Closed Juraci closed 5 years ago
Q: Where inside events-reader should the consumer be placed?
A: The consumer will need to be split out of the events-reader file. Maybe call it events-consumer or events-runner
Q: The topics cannot be created on the fly, so we will have to create a kafka topic beforehand, what should be the names of the topic to be created?
A: This doesn't make sense (topics can't be created on the fly) - how would kafka know the operating context of your service? It frankly *must* allow topic creation, and cannot know the context of creation. I think most likely i don't understand the real question - we should discuss this in person
Q: There should be more than one topic?
A): Absolutely. Each service:collection pair should have it's own topic. So fuse-telemetry:canalarms would be a topic, and iam:permissions may also be a topic. We should discuss topic naming (need to namespace so you can't get collisions across services on our platform).
https://github.com/kristofsajdak/hapi-rx-sse-examples/blob/master/kafka-sse-filter/kafka-sse-filter.js#L49 -> doesnt this solve your first blocker?
@ssebro no, the problem is not from Kafka to SSE, it is from the oplog to kafka. We would have to know what was the last thing produced to Kafka.

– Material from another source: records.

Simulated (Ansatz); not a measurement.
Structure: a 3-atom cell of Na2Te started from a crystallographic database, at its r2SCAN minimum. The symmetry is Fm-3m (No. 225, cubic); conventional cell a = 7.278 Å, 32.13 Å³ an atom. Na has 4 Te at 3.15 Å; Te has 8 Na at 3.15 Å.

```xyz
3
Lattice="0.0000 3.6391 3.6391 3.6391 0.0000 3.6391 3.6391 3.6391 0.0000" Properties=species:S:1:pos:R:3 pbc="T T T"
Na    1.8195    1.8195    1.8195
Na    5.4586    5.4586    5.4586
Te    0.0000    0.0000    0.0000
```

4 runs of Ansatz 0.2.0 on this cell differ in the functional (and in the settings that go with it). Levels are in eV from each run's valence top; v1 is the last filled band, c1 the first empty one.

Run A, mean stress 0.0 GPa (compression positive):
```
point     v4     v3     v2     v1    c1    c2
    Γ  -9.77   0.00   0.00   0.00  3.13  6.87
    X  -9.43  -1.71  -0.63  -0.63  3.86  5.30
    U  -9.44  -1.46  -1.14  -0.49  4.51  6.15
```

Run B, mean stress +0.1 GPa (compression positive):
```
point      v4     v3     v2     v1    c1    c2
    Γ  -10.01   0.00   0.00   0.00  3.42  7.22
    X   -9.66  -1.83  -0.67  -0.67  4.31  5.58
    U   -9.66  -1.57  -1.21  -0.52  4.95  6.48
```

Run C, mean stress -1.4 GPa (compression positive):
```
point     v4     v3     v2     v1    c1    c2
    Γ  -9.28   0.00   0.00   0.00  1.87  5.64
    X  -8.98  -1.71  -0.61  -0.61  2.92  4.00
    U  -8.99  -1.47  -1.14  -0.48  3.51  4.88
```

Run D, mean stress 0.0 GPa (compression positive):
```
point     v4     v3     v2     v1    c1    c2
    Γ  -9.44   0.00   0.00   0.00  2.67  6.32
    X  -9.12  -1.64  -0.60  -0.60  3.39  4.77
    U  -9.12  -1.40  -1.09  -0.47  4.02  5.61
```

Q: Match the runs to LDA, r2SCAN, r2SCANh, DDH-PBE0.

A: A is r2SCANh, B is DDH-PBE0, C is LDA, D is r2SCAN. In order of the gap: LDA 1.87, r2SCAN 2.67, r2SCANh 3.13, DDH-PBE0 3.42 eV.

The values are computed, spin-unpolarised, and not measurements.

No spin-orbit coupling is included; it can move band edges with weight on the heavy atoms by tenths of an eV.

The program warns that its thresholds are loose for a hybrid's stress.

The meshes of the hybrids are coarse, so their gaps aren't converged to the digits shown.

@Juraci there should only be one piece of code streaming from the oplog to kafka, and that piece of code should already have a debounced checkpoint write function - can't you just call it? If you need to store more details in the checkpoint write, that also seems very trivial.
@ssebro the whole point of using Kafka would be to decrease the amount of operations in the oplog. By using a checkpoint writer or anything else to track messages from the oplog to Kafka just defeats the purpose. Kafka would be just another queue that we have to sync, which seems to be a lot of work for absolutely no benefits.
I guess the main point it's around how we are dealing with our tools (Kafka and Mongo).
First, we are seeing events in our application and streaming them out through the internet to Kafka. Then, the same app which sent the event away, it's consuming the event back to trigger event handlers in the app. (I understand the concern of having the app going down and have to replay some events, but in my opinion, things a lot worst could happen in case of Kafka dies for example)
The second thing it more related to need of atomic operations between persist data and stream the event out. Considering this article, mongo before return an acknowledgment to the app it creates snapshot. So, even if mongo dies and we have sent the event away, when mongo restarts, we will have the data persisted. That's why, I don't see the reason of checking the oplog to stream events.
This Pull Request is intended to document the experiments we have made streaming events from the oplog to Kafka and from Kafka to SSE.
Hypothesis: We believe that by adding kafka to harvesterjs sse implementation Will result in a decreased amount of queries to the oplog We will have confidence to proceed when we see a decreased amount of connections to the oplog for a single resource
Results:
[Blocker] It would be necessary to have a mechanism in place to figure out what was the last thing transferred from the oplog to a particular Kafka topic for a specific client taking the last-event-id into consideration. This alone invalidates the Hypothesis.
[Blocker] There is no way to create topic programmatically on Kafka. Documentation no-kafka.
Harvesterjs based apps would have to have a Kafka infrastructure in place.
Kafka slows down the SSE process by several seconds.
This is not the recommended use of Kafka (the same app producing and consuming from a particular topic). Kafka is meant for distributed systems, the main benefits of having Kafka as a central queue would be lost with this approach.